To Kill A Mockingbird was the first and only novel published by Alabama native Nelle Harper Lee. The story is set in Maycomb, Alabama, a fictionalized version of Lee’s own hometown of Monroeville. It tells of a young girl coming of age in the rural south while confronting issues of race, class, and gender that are first raised when her lawyer father agrees to represent a black man accused of assaulting a white woman. Lee’s own father was a lawyer, and admittedly the model for the character of Atticus Finch in the book. Scout’s childhood friend Dill was also drawn from the author’s personal experience—she grew up living next door to a young Truman Capote! While Lee’s relationship with Capote soured in their adult years when he took to drinking and refused to dispel a rumor that he had helped Lee write To Kill A Mockingbird, they were close friends when Capote spent his childhood summers with his aunt and uncle in Monroeville.
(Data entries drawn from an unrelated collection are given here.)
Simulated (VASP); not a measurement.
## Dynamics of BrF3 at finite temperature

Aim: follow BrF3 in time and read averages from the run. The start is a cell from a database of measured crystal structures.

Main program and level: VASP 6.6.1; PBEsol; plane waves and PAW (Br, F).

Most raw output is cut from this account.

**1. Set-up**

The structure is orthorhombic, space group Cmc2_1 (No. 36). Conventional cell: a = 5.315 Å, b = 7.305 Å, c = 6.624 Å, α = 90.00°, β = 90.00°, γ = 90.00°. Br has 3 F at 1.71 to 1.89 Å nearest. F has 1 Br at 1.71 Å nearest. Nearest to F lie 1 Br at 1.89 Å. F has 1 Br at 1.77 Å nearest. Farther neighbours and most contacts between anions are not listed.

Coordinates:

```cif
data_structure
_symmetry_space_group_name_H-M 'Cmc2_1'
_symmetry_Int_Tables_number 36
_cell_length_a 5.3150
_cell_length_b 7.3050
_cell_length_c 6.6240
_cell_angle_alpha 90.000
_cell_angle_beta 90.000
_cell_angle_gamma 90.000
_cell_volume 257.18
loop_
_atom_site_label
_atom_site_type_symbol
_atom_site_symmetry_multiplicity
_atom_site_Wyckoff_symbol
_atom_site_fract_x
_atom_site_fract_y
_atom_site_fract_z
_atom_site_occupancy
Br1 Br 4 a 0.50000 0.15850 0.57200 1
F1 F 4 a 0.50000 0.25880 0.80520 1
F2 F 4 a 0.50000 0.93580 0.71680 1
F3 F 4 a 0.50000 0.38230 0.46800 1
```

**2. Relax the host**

Lee built her writing skills while working for literary and humor magazines at Huntington College and the University of Alabama, while pursuing a degree in law like her father and older sister. One term short of finishing her studies, Lee quit school and moved to New York to focus on her writing. Her friend Capote eventually introduced her to an agent there, and she spent a number of years toiling over what would become To Kill A Mockingbird while working desk jobs or surviving on her friends’ generosity and faith in her writing skills. A famous anecdote expresses the frustration Lee often felt with her work during this period. Supposedly, she once tossed the unfinished manuscript out into the snow, and her editor sent her out to retrieve it.
Published in 1960 to wide acclaim, To Kill A Mockingbird became an instant best seller and won the Pulitzer Prize the following year. The iconic story was quickly made into a Hollywood film that garnered its own buzz. Starring Gregory Peck as Atticus Finch, it won three Oscars that year, including a best adapted screenplay award for Horton Foote. It was adapted for the stage in the 1980’s. Harper Lee’s hometown puts on a huge production of it each summer though the author herself has never attended the play. In Monroeville, the central trial scenes are performed in the county courthouse. There, blacks and whites are segregated as they would have been under Jim Crow laws, and white male jurors (the only citizens eligible when the story took place) are chosen from the audience.
The fame that came along with the success of her novel unsettled Nelle Harper Lee, and after a few years of granting interviews, she retired from public life to focus on her writing again. She has only published a few essays over the last forty-five years, and prefers to live quietly in her hometown of Monroeville, where locals protect her from the prying eyes of journalists and her legions of fans.